A prudent question is one half of wisdom: The consequences of business email compromise on purchasers | Part 3
At a glance
- In Intengo Imoto (Pty) Ltd t/a Northcliff Nissan v Zoutpansberg Motor Wholesalers CC t/a Hyundai Louis Trichardt [2025] JOL 69171 (SCA), the Supreme Court of Appeal (SCA) had to consider whether a purchaser, who pays the purchase price into a bank account other than the account of the seller, due to a fraudulent substitution of account details through business email compromise, has in fact discharged their obligation in terms of the agreement.
- The SCA reasoned that payment by a debtor by way of an EFT is only effected when the funds are received in the creditor’s bank account.
- The debtor's obligation is not discharged when payment is made into an account which the debtor believes to be the correct bank account.
This resulted in payment of the proceeds of the sale into a fraudulent account. In part 2, we focused on the case of Edward Nathan Sonnenberg Inc v Hawarden [2024] JOL 65083 (SCA), in which the Supreme Court of Appeal (SCA) considered the liability of a law firm in respect of a claim by an individual for pure economic loss caused by an alleged negligent omission, i.e. the failure to confirm banking details telephonically. In that case, the SCA upheld the first principle of the law of delict, that everyone has to bear the loss that they suffer.
In the recent case of Intengo Imoto (Pty) Ltd t/a Northcliff Nissan v Zoutpansberg Motor Wholesalers CC t/a Hyundai Louis Trichardt [2025] JOL 69171 (SCA), the SCA had to consider the question of whether a purchaser, who pays the purchase price into a bank account other than the account of the seller, due to a fraudulent substitution of account details through business email compromise, has in fact discharged their obligation in terms of the agreement.
In this case, Intengo Imoto (Pty) Ltd (Intengo) and Zoutpansberg Motor Wholesalers CC (Zoutpansberg) concluded a partly written and partly oral agreement for the sale of two Nissan NP200 vehicles by Intengo to Zoutpansberg for an amount of R290,000. The written aspects of the contract were reflected in two invoices, one for each of the vehicles, and contained the particulars of the vehicles, the price, delivery address and the banking details of the seller, Intengo. The parties also agreed that the invoices would be dispatched by Intengo to Zoutpansberg via email, whereafter the Zoutpansberg would effect payment of the purchase price by way of an electronic funds transfer into the bank account specified in the invoice. Upon receipt of payment, Zoutpansberg would take delivery of the vehicles.

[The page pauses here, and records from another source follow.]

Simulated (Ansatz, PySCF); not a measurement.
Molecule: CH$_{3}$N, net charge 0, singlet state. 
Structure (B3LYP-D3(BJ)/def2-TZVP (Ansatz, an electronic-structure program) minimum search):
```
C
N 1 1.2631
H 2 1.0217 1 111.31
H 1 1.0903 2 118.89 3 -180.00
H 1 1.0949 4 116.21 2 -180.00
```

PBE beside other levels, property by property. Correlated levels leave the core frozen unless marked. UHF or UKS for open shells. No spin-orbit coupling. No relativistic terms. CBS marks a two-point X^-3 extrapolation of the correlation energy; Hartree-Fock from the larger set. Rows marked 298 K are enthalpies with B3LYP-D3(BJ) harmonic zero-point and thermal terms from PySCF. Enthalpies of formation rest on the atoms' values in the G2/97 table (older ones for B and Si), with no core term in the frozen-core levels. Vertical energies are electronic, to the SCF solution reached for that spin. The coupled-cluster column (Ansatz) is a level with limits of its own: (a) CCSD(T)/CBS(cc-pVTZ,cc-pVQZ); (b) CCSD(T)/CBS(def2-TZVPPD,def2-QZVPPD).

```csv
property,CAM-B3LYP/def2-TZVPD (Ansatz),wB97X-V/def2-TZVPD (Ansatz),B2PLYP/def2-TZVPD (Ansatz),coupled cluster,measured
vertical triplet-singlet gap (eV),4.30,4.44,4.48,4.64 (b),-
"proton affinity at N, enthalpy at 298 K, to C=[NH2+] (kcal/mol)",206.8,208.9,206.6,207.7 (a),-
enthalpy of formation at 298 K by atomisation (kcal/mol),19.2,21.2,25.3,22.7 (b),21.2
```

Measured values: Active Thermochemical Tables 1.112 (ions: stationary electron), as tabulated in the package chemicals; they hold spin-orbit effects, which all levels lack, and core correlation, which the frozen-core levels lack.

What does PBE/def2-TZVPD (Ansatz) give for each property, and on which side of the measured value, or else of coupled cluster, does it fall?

A representative of Intengo addressed email correspondence to Zoutpansberg, requesting invoicing details of Zoutpansberg. Zoutpansberg duly provided such details and Intengo issued invoices reflecting Intengo’s correct banking details. However, after transmission, Intengo’s email was intercepted and the banking details on the invoices were altered. Zoutpansberg proceeded to pay the full purchase price of both vehicles into the fraudster’s account, believing it had made payment to Intengo. Intengo, having received the respective proofs of payment, and unaware that payment had not in fact been received, released both vehicles. Intengo later discovered that the funds had not been credited into its account and instituted proceedings for payment of the purchase price.
The issue before the court was therefore whether a debtor’s payment into a fraudulent third-party account, mistakenly believed to be the creditor’s account, constitutes a valid payment discharging the debtor’s contractual obligation in terms of the agreement.
The matter was initially heard in the Regional Magistrates’ Court, which held that Zoutpansberg was liable for the outstanding purchase price. In line with the reasoning of the SCA in the aforementioned case of Edward Nathan Sonnenberg Inc, the court a quo upheld the first principle of the law of delict, that everyone has to bear the loss that they suffer. As Zoutpansberg had failed to verify Intengo’s banking details before making payment into the bank account contained in the fraudulent invoice, as Hawarden similarly had, it had to bear the loss suffered as a consequence of its negligent omission.
The High Court, however, overturned the decision of the court a quo, on the basis that Intengo bore the risk of any loss by choosing email, which had the potential for interception, as its mode of communication, together with an electronic funds transfer as its mode of payment.
In view of the finding of the High Court, Intengo petitioned the SCA. The SCA reasoned that payment by a debtor by way of an EFT is only effected when the funds are received in the creditor’s bank account. The debtor’s obligation is not discharged when payment is made into an account which the debtor believes to be the correct bank account. Payment into an unauthorised account, even where induced by fraud, does not amount to payment to the creditor.
The SCA also emphasised that where a debtor pleads payment as a defence, the onus rests on the debtor to prove actual payment to the creditor. In this regard, the court held that Zoutpansberg was unable to prove that Intengo’s account had been credited, and accordingly its defence failed.
The SCA therefore did not deviate from its long-standing position that debtors are responsible for taking reasonable steps to ensure that funds are transferred to the correct bank account. The responsibility lies with the debtor to ascertain the banking details and ensure that the funds are credited to the correct bank account. By extension, purchasers should be wary of holding financial institutions liable for losses suffered due to a fraudulent substitution of banking details through business email compromise, in circumstances where such loss could have been prevented by exercising caution and confirming the correct banking details before making payments.